Inevitable Empires: Do We Buy Huang Yong Ping’s Vision?
- Giulia Carletti
- 28 giu 2016
- Tempo di lettura: 3 min

Monumenta 2016 - Huang Yong Ping – Empire, photo © http://www.loeil2fred.com/. Courtesy of the artist and Kamel Mennour, Paris.
Yes. Monumenta 2016 at Grand Palais, Paris, is over. But some thoughts came out about the majestic installation of Huang Yong Ping, Empires, especially designed for the exhibition and shaped as a monumental reflection on the capitalist reality.
The 250-meter skeleton of a giant snake runs across piles of containers and worms its way through the huge enlightened space of the Gran Palais, playing with its spaces, its light, its history. His aluminum ribs echo the iron structure of the dome. Weaving through groups of freight containers, the silvery snake reaches the exit of the palace, with his mouth open in a silent scream and his gaze directed toward a giant reproduction of Napoleon’s bicorne, specifically the one worn at the Battle of Eylau. It is interesting to notice how the bicorne evokes an 1826 satirical oil by Charles de Steuben, titled Les Huit Époques de Napoléon Ier, on show at Carambolages (2 March – 4 July 2016, curated by Jean-Hubert Martin), another exhibition at the Grand Palais, in the section displaying items recalling the theme of dictatorship and imperialism.
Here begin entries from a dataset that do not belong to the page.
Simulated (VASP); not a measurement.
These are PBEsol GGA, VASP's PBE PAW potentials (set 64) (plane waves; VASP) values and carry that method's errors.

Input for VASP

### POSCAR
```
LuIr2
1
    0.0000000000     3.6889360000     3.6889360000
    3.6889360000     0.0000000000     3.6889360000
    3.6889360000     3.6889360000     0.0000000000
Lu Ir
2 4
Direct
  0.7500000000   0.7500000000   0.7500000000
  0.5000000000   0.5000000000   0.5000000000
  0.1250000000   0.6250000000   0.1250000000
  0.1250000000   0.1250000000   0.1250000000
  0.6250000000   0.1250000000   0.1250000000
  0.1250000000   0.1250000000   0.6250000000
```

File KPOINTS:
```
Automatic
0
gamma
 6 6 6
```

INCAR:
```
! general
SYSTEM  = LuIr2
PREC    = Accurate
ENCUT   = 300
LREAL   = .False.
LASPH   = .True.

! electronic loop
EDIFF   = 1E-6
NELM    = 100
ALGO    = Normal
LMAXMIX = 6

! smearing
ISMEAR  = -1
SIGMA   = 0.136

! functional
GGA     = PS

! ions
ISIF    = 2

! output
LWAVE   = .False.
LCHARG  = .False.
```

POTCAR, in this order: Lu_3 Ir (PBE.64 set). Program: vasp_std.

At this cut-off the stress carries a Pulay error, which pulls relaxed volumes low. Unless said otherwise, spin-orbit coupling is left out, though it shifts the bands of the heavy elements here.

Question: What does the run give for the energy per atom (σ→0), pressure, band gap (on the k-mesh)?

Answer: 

Since 2007, the Grand Palais’s cross-shaped nave has been the scenario for Monumenta, an exhibition showing site-specific works by internationally renowned contemporary artists such as Anselm Kiefer, Richard Serra, Christian Boltanski, Anish Kapoor, Daniel Buren and Ilya and Emilia Kabakov.
The artist Huang Yong Ping (b. 1954), the pioneer of contemporary art in China, settled in France in 1989 from a small harbor called Xiamen, China. Then he started investigating issues such as economics, religion, struggles, and crises, whose fractures he was able to discuss and express through his famous large-scale works, , which is the reason behind his low profile in the art world. Huang Yong Ping was the founder of a radical movement called Xiamen Dada in 1986, an attempt to combine Western Avant Gard with Eastern philosophy and culture – effectively expressed in the motto “Zen is Dada, Dada is Zen” – and represented France at the 1999 Venice Biennale.
The way the skeleton unfurls among the containers evokes the way in which dinosaurs remains are displayed in Natural History museums. Well, this is 21st century natural history, in which freight containers are the remains of the globalized market economy and we, the public, are an active part of the whole installation. “It is very important that visitors walk around in its belly, because we are the nourishment of the snake,” the artist says (Financial Times).
Huang Yong Ping explores the idea of capitalism utilizing three elements, as a sort of (un)holy trinity: the containers, the bicorne and the snake’s skeleton. The containers represent how fast and easy the binomial goods-wealth are spread (not always in the right areas): they are capitalism’s object and (at times) subject. The bicorne is an icon and a symbol of imperialism’s imposing face, of the power struggles created among and by the protagonists of this violent dimension: it is capitalism’s mode of action. Eventually, the snake is the blind strive to conquering, to gaining, to eating without actually feeding itself; it is man’s delusion of omnipotence towards his possibilities and his will to become eternal through materialism: basically, it is capitalism’s soul, the inner essence of the whole story.

Monumenta 2016 - Huang Yong Ping – Empire, photo © http://www.keblog.it . Courtesy of the artist and Kamel Mennour, Paris. Above: Monumenta 2016 - Empire, map.
Far from being an umpteenth debate against capitalist reality, Empires seems to show us an unbiased perspective on capitalism and imperialism but also its heavy presence within life, through the magnitude and monumentality of Huang Yong Ping’s installation which grants it assertiveness as well. A landscape as well as a conceptual portrait, the massive installation makes its way into the mind of the visitors, suggesting them to admire the disquieting and displacing spectacle that has been created, without actually refusing it. “It’s not up to the artist to judge,” he says, “Globalization, this hunger for power, is part of the human condition and it’s also part of nature, like any natural disaster” (Forbes). Perhaps, Huang Yong Ping’s attempt to resemble human reality as innately evil – à la Hobbes –turns out to be a little uncomfortable. Should we investigate on and question a little more the cultural roots of this “natural disaster”? Do we just trust Huang Yong Ping?